White Sox Minor League Update: July 5, 2025
The best of the system advance with wins, with Tanner McDougal winning his second in a row
The system fought back strong after a winless Friday, with the three winning teams all getting back on the left-hand column with various degrees of domination.
Charlotte Knights 7, Jacksonville Jumbo Shrimp 2 (Statcast box)
Nearly every hitter who stars with Charlotte is a familiar face, given two-thirds of the lineup has seen time in Chicago this year. So yeah, Tim Elko, Korey Lee and even Jacob Amaya have all taken star turns with the big club already this season.
A quick look at Tim Elko and Jacob Amaya's Home Runs from tonight! pic.twitter.com/c88dWUNIK8
— Charlotte Knights (@KnightsBaseball) July 6, 2025
But starting pitcher Evan McKendry? OK, well, he’s a Brewers product so given that ridiculous 2025 pipeline down I-94 it’s almost as if we know him as well. But the righty really got the job done for the Knights tonight as they scraped back to .500 (43-43), with an efficient five-inning, 55-pitch effort. Well done, big fella.
Birmingham Barons 7, Chattanooga Lookouts 0
It was touch-and-go for a sec, as the Birmingham offense wasn’t doing too much in support of Tanner McDougal (six scoreless innings), but the ascendant starter star departed with a 2-1 lead and a five-spot from the visiting Barons iced the righty’s sixth win of the year. Just one extra-base hit in this one, and not an RBI XBH at that, so there was some clever station-to-station play and timely sac hits from the bats. The Barons improved to 43-37.

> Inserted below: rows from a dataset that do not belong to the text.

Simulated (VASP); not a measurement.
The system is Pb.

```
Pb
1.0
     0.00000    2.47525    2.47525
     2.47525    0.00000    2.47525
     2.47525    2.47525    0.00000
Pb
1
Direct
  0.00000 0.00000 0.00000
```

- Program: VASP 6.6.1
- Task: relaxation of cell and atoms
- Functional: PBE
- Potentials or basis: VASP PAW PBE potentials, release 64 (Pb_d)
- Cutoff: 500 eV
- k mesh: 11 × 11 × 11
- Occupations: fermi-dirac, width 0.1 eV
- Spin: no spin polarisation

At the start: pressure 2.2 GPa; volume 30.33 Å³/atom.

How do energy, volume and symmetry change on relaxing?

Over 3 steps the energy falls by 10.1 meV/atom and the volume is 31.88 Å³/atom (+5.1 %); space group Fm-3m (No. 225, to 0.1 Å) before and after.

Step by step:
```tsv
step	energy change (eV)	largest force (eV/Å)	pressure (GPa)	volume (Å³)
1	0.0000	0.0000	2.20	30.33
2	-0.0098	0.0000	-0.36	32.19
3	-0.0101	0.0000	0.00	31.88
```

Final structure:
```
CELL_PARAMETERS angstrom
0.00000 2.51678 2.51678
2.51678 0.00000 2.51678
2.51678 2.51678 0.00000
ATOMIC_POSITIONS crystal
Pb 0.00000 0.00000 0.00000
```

Hub City Spartanburgers 6, Winston-Salem Dash 1
The Dash (29-50) were lucky this one was played in “Hub City,” a location you’ll find on no map, because this effort was one for invisible ink. By that I mean it had all the markings of a traditional and customary Winston-Salem loss: meh pitching, offense so bad at executing it should be executed, shoddy defense, and the token run scored in the ninth to spoil a shutout and further ignominy. Next game, please.
Hickory Crawdads 10, Kannapolis Cannon Ballers 5
This type of weirdness you don’t usually see: a doubleheader within one, nine-inning game. The opener went 5 ½ innings and ended in a scoreless tie. The nightcap? Oof: Dads 10, Ballers 5. Or, put another way, if Hickory had only been allowed to bat in the sixth inning tonight, the two teams would have played into extras, at 5-5. Kannapolis (36-44) is seeing its godawful June stretch into July, and the likelihood of seeing any playoff action among the affiliates — much less the two-pack we got in 2024 with Kanny and Birmingham — is remote.
ACL White Sox 11, ACL Dodgers 7
With a loss on Friday, the Complex Sox (26-21) tumbled back out of first place, and it’s clear that the quick morning-game turnaround on Saturday was their mark in the sand: WE WILL NOT FALL FROM FIRST. To that end, the Complexers put a five-spot up in their first bats and never trailed in the game. However, the Dodgers (26-22) are a formidable opponent, and fought back by midgame to tie the contest up, 5-5.
What did the Sox do? Almost immediately after getting knotted, in the sixth inning, Chicago’s youngest put up ANOTHER five-spot. That’s BUFF. The club followed some of their usual tactics in clawing back into first: Running wild on the bases, just enough by way of heavy clouts, and relief pitching to the rescue. The polls will provide the individual accolades, but beyond a give-back start from Fabian Ysalla (5 IP, 8 H, 5 R, 3 ER, 3 K) it was a full-roster team effort.
Oh, wait, in a hi-larious postscript, Complex Sox skipper Danny Gonzalez was ejected from the game before the second inning, likely a result of protesting Leandro Alsinois being called out on strikes to end the five-run first.